In a scene in the recent movie The Departed, a special-operations officer interviews a young cop to determine if he is suitable to join an elite unit. The officer doggedly attempts to provoke the initiate into losing his cool in order to test whether the neophyte has the necessary maturity and strength of character.
At a crucial point in the interview, the officer growls, "Do you want to be a cop, or do you want to appear to be a cop?" His point is that some people are attracted merely to the power associated with the role of police officer, not to the hard work and risk that go along with doing the job well.
The same can be said of candidates for positions in academic administration: Some are drawn to the potential power and authority -- not to the arduous labor that goes into actually being a department head, a dean, or a president.
For purposes of contrast, think of those administrators attracted to the power of the position as "bureaucrats" and those whose first priority is to use power to move an institution forward as true "academic leaders." The former are easy to spot: They just want to be in charge. They have no real vision or desire to advance a department or an institution; they simply want to have people report to them -- they want to be "the boss," "the decider." Consequently, they have little investment in change and are quite comfortable with the status quo.

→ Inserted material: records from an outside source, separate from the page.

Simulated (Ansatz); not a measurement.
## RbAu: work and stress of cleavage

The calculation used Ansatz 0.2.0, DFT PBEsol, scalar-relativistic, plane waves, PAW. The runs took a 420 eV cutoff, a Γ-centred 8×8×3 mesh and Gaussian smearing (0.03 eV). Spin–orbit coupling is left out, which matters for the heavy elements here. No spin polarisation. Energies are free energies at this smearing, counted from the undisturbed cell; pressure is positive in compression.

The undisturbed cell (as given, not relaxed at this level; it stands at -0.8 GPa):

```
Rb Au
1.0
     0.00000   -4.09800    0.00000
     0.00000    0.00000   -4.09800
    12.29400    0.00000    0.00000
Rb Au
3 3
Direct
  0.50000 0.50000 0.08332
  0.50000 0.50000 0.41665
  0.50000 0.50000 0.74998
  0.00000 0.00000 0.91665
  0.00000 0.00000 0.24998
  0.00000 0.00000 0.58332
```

A faculty member I know summed it up best when she complained about her dean: "In four years as dean, she hasn't done anything to lead us. All she's really interested in is being seen as 'big man on campus.' She likes hobnobbing with visiting dignitaries but not helping us solve our very real problems."
To the extent that bureaucrats are overinvested in the idea of being in charge, they will be uncomfortable with the concept of shared governance and will insist on controlling both the decision-making process and the result. They will avoid opening up decision making to a wide constituency because they will always assume that they know best and that the faculty has a skewed sense of the issues. Their administration is likely to be characterized by Star Chamber secrecy, not openness and transparency.
In contrast, true academic leaders are all about change. They want to lead their departments and colleges to new levels of prominence. They want their programs to be among the best of their kind. They are not content with simply "being" in a position.
Academic leaders understand that it is imperative to involve different groups of people in deliberations over important decisions. Good leaders are not preoccupied with being in charge or being the boss but with leading their program toward a particular goal.
A common trait distinguishing those two administrative types is that genuine leaders tend to surround themselves with the best talent available. They seek out the most capable specialists as staff members and supervisors. Genuine leaders often will appoint someone with substantially more knowledge and experience than they possess.
Bureaucrats, in contrast, often feel threatened by especially capable colleagues, interpreting the presence of such individuals as somehow diminishing their authority or ability to be in charge. I know a business dean who, in the space of three years, replaced all five of his department chairs. I was stunned when he told me, "I want them all to know who's boss. They owe me, and they know it."
Such an unabashed admission is shocking because it reveals that the dean's highest priority is not his college but a selfish preoccupation with gaining and maintaining his power.
Because bureaucrats are not motivated to effect change, their default position is to block or deny most requests from those below them. Their constant refrain is "No, we can't do that." Or "There's not enough money for us to take on that project." Or (my favorite) "We've never done it that way before."
The effect of that default position is to stifle innovation and progress. It is easier to say no and be done with a situation than to engage in the kind of creative problem solving that might lead to a workable solution.
The default position of true leaders, however, is to keep an open mind to new and innovative ideas. Their refrain is likely to be "Well, let's explore how we might make that happen." They encourage people to be imaginative and to experiment with more effective and efficient ways to do business.
The disadvantage to being an academic leader as opposed to a bureaucrat is that you always run the risk of making your constituents unhappy with the changes you hope to bring about. Change is unsettling to many people because it means disrupting comfortable norms. So, if your primary concern is simply to stay in office, to appear to be a leader rather than to actually be one, then avoid change at all costs; don't rock the boat.
Obviously, those two portraits are caricatures. Complex management styles cannot easily be reduced to a neat opposition. Yet placing those two exaggerated types in relief is instructive because it sheds light on some important principles of academic administration. And even though I relied on exaggeration to make my point, the fact is that administrators fitting those descriptions do indeed exist. We have all known and perhaps worked with both.
The point is that when we take on administrative responsibilities we also face choices as to what kind of manager we will become. Will we choose to be someone who simply wishes to be in charge, who is suspicious of open decision making, who feels threatened by capable colleagues, and whose default position is to block most requests?
Or will we choose to be someone who attempts to effect productive change, who involves all stakeholders in important decision making, who seeks out the best talent available, and who keeps an open mind to new ideas?
The scene I mentioned from The Departed reminds me of a line from another movie that underscores my point nicely. In The American President, the lead character, played by Michael Douglas, has an epiphany: "I was so busy trying to keep my job that I forgot to do my job." How many academic administrators, I wonder, could say the same thing?